Robbie Edwards: We typically handle
gameplay revisions in parallel to the development. Features and tasks
that have a dramatic impact are usually completed first so that we
can begin gameplay reviews very early. Where possible, the gameplay
evaluations may even be done where there final tech and content isn’t
available.
When it comes to polish though, we
strictly focus on polish post Beta. At beta, all features are
complete and we spend our remaining cycles addressing bugs and adding
polish where feasible. During our polish phases, we regularly have
great strides in performance improvement and visual quality.

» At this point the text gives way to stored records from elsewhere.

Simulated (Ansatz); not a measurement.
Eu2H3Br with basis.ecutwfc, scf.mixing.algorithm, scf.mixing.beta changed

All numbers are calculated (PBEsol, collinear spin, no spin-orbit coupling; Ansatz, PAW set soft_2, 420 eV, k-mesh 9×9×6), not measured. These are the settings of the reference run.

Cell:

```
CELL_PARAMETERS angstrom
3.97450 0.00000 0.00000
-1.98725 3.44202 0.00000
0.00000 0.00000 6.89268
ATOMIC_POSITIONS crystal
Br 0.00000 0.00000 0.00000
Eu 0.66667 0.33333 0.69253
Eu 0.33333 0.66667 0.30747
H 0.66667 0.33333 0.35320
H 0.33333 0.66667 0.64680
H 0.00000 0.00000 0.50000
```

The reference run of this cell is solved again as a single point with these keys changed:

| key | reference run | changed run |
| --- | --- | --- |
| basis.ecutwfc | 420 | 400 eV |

Frank Rogan: On this, I’m a big fan
of productions that heavily front-load mechanics and character,
camera and controls into prototyping and long-ish pre-production
phases (a la the Cerny Method), so iteration and polish is
essentially built into the entire development cycle.
Adrian Crook: First off, gameplay
refinement is done throughout development. Scrum focuses on taking
features to completion before moving on to additional work. But it's
always nice to have some time at the end to tweak. To do this, you'll
need to have managed the project's scope shrewdly. Often you'll have
a hard ship date to hit - there are very few companies that can take
the "we'll ship it when it's ready" attitude - so any
slippage along the way steals time from a pre-established polish
period at the end.
And every project slips their milestone
dates at least a bit during development. So be prepared to refocus
scope along the way, trimming lower value features in order to retain
your polish period. When the final bell rings, I'd sooner have 5
features at 100% complete than 10 things at 50% complete.
Re: whether or not polish and testing
are concurrent, I think they are. Fixing bugs goes hand in hand with
polishing and balancing a game.
Building design in Project Gotham Racing 3
Peter O'Brien: We aim to build gameplay
iteration into the project much earlier than at the end, note the
words aim to. In some cases, gameplay is your primer so you can be
iterating from month one. Depending on the gameplay component it will
either run in parallel with content (circuits design when creating
the cities in PGR for example) or sit within its own area. It
really depends on the goals.
Harvard Bonin: I believe they are
integrated - but it takes a disciplined producer to recognize when
its just time to be done. Build in the polish phase and be very
greedy about giving it up. Create specific goals for bug counts, type
of bugs to fix and when, etc. Work and partner with your QA manager
and also make sure the team if very aware of polish cut off dates.